Hacker News new | ask | show | jobs
by imgabe 3688 days ago
> Even today it's no problem to analyze the Facebook picture of some random person and calculate a chance of that person being an alcoholic in X years based on the number of party pictures they share.

The problem is not that this calculation exists, but that people so easily misinterpret it. It doesn't mean "Person with these photos has a 65% chance of being an alcoholic in 5 years", what it REALLY means is "65% of the people with these photos became an alcoholic in 5 years".

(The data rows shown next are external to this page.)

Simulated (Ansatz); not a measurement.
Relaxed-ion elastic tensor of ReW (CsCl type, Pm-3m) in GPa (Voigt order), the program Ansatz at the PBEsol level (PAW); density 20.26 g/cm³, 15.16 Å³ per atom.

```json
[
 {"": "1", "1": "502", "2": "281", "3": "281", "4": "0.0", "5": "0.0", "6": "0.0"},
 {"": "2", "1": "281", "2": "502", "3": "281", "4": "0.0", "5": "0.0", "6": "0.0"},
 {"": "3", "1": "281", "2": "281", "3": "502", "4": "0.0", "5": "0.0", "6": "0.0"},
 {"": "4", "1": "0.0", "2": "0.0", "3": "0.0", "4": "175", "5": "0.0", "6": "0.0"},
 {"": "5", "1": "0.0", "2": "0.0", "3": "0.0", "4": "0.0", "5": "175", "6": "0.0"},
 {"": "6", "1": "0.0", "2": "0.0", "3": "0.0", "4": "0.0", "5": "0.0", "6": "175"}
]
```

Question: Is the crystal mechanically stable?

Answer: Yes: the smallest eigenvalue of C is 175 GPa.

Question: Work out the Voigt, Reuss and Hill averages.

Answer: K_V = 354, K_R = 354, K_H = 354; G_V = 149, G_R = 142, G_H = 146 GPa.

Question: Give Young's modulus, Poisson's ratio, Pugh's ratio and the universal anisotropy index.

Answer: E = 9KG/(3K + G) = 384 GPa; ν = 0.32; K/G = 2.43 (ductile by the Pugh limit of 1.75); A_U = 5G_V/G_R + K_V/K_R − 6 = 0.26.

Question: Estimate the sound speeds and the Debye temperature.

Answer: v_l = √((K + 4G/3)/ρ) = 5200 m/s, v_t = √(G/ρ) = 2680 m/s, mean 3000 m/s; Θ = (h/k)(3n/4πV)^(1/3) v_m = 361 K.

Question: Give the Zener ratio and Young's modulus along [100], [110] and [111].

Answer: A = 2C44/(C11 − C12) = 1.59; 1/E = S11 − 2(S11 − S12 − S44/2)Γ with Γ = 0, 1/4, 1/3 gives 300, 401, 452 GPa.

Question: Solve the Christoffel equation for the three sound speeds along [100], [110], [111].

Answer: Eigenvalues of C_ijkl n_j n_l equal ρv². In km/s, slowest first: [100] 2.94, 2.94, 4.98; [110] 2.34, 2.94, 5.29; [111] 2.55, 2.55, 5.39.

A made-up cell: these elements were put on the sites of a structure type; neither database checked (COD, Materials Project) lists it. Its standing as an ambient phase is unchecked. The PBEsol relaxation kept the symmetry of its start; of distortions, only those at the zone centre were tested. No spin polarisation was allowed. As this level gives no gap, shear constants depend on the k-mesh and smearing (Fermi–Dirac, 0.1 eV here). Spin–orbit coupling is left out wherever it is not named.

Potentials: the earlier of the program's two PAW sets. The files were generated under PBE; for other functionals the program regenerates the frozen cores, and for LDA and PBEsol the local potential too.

That is a HUGE difference. For the remaining 35% there is perhaps some additional factor not included in the existence of the photos that guarantees there is a 0% chance of them ever becoming an alcoholic. When you try to apply general statistics about a large population to a single individual, it's not as simple as just saying "65% of the time this person will become an alcoholic". That's ridiculous anyway, because the person will only live one life, one time.

2 comments

The calculation is useful from a marketing perspective. If I decide to advertise alcoholism treatments to these people in five years' time, I'll have a lot more success then if I'd just picked people at random to advertise to.
..and in the meantime, you can advertise alcohol to these people. It's a win-win! </evil>
This distinction seems relevant only if you target one person, which seems pretty rare. In reality you're going to use this metric on a pool of people, in which case 65% of them would become an alcoholic in 5 years.
It becomes a problem when it's used for profiling, such as "Don't hire that person, there's a 65% chance they'll be an alcoholic" or "send a drone to kill that person, there's an 80% chance they're a terrorist"
I agree that it's a problem, but your distinction still seems generally pointless. If you have a company policy to not hire alcoholics and you reject 1,000 people based upon this metric then 65% would have been an alcoholic.
It is a problem for the 350 non-alcoholics who are unable to get a job because the hiring manager doesn't understand statistics.